196. What is an indeclinable word and what are its signs?
197. How many types of indeclinable words are there?
198. Which nouns are necessarily indeclinable?
199. How many types of nouns are there that are indeclinable for a reason?
200. What are intended vocatives indeclinable on?
201. What is the subject of a lā that denies a whole genius indeclinable on?
202. What are compound numbers indeclinable on?
203. What are the six directions indeclinable on?
204. What verbs are necessarily indeclinable?
205. What are preterite tense verbs indeclinable on?
206. What are imperative verbs indeclinable on?
207. What verbs are there that are indeclinable for a reason?
208. Are the signs of indeclinable words ever implied?
196. An indeclinable word is a word whose end does not change no matter where it is in the sentence, for example: مَن رأیتَ. It has four signs: a dummah, fathah, kasrah, and sakūn. The dummah and kasrah are specific to nouns, for example: حَیثُ , and prepositions, for example: مُنذُ. The fathah and sakūn are seen both in nouns, for example: أینَ , verbs, for example: قامَ, and prepositions, for example: لَیتَ.
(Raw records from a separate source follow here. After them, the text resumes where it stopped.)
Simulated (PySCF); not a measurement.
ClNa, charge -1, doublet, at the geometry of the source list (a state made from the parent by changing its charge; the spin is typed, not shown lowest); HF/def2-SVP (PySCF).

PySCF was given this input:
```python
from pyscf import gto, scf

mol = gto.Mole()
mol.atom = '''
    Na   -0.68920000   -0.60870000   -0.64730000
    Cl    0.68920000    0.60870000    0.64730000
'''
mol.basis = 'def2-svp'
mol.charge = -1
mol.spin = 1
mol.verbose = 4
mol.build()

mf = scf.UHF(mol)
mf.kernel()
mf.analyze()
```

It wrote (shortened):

197. There are two types of indeclinable words: necessary indeclinable words, which are indeclinable in every state and words that are indeclinable for a reason which will be made declinable when the reason disappears.
198. The nouns which are necessarily indeclinable are: personal pronouns, demonstrative pronouns, conjuncts, conditional nouns, interrogative nouns, some metonymies, some adverbial nouns of time and place, verbal nouns, and sounds.
199. There are four types of nouns which become indeclinable for a reason: First; intended vocatives, second; the subject of a lā that denies a whole genius, third; compound numbers, and fourth; the six directions and similar words.
200. If an implied vocative is singular it will become indeclinable on a vocalized dummah, for example: یا رجلُ or an implied dummah, for example: یا فتیَ. If it is in the dual form it becomes indeclinable on an alif, for example: یا مُؤمنانِ. If it is a masculine sound plural it becomes indeclinable on a wāw, for example: یا مؤمنونَ.
201. If the subject of a lā that denies a whole genius is indefinite and singular (not a compliment to a prefixed noun or similar to a compliment to a prefixed noun) it is always made indeclinable on a fathah, for example: یا رَجُلَ في الدَّارِ. If it is in the dual form or a masculine sound plural it is made indeclinable on a yā', for example: لا عالِمَینِ و لا عالِمِینَ في المدینة.
202. If the compound number is inbetween 11 and 19, excluding 12, both of its parts are made indeclinable on a fathah, for example: جاءنی خمسَةَ عَشَرَ رَجُلاً.
203. The six directions, which are:، تحتُ ، یمینُ ، شمالُ ، خلفُ و قُدَّامُ فوقُ and whatever else has their meanings, for example: قَبلُ ، بَعدُ ، أولُ ، دونُ ، و حسبُ, are all made indeclinable on a dummah.
204. Verbs that are necessarily indeclinable are the preterite tense and the imperative.
205. The preterite tense is made indeclinable on a fathah. Hence, it is correct to say that if a plural wāw or nominative pronoun is added to it, it would have an implied fathah due to the vowel sign in congruence with the wāw in the first case and the sakūn in the second.
206. An imperative is made indeclinable on a sakūn if the feminine nūn is added to it, for example: اِحفَظنَ or its last letter is sound and there is nothing added to it, for example: اِحفَظ. It is made indeclinable by erasing its last letter if it is weak and nothing is added to it, for example: اُدنُ. It is made indeclinable by erasing the nūn if it is connected to the dual alif, the plural wāw, or the second person yā', for example: اِحفظا. It is made indeclinable on a fathah if it is connected to a nūn of emphasis, for example: اِحفَظَنَّ.
207. The verbs which are made indeclinable for a reason are the aorist tense verb and no other. It is made indeclinable on a sakūn if the feminine nūn is added to it, for example: یَذهَبنَ. It is made indeclinable on a fathah if a nūn of emphasis is added to it, for example: لِیَحفَظَنَّ. If the aorist tense verb is not in these two cases then it is declinable.
208. Indeclinable signs are implied just like declinable signs are, either because another sign takes its place or because there is a reason that it cannot be mentioned, for example in vocatives, whether they be indeclinable before the vocation (یا حِذامِ) or declinable before it (یا یحییَ), or in aorist tense verbs ending in an alif (دَعا), or the subject of a lā that denies a whole genius (لا فتیَ هُنا).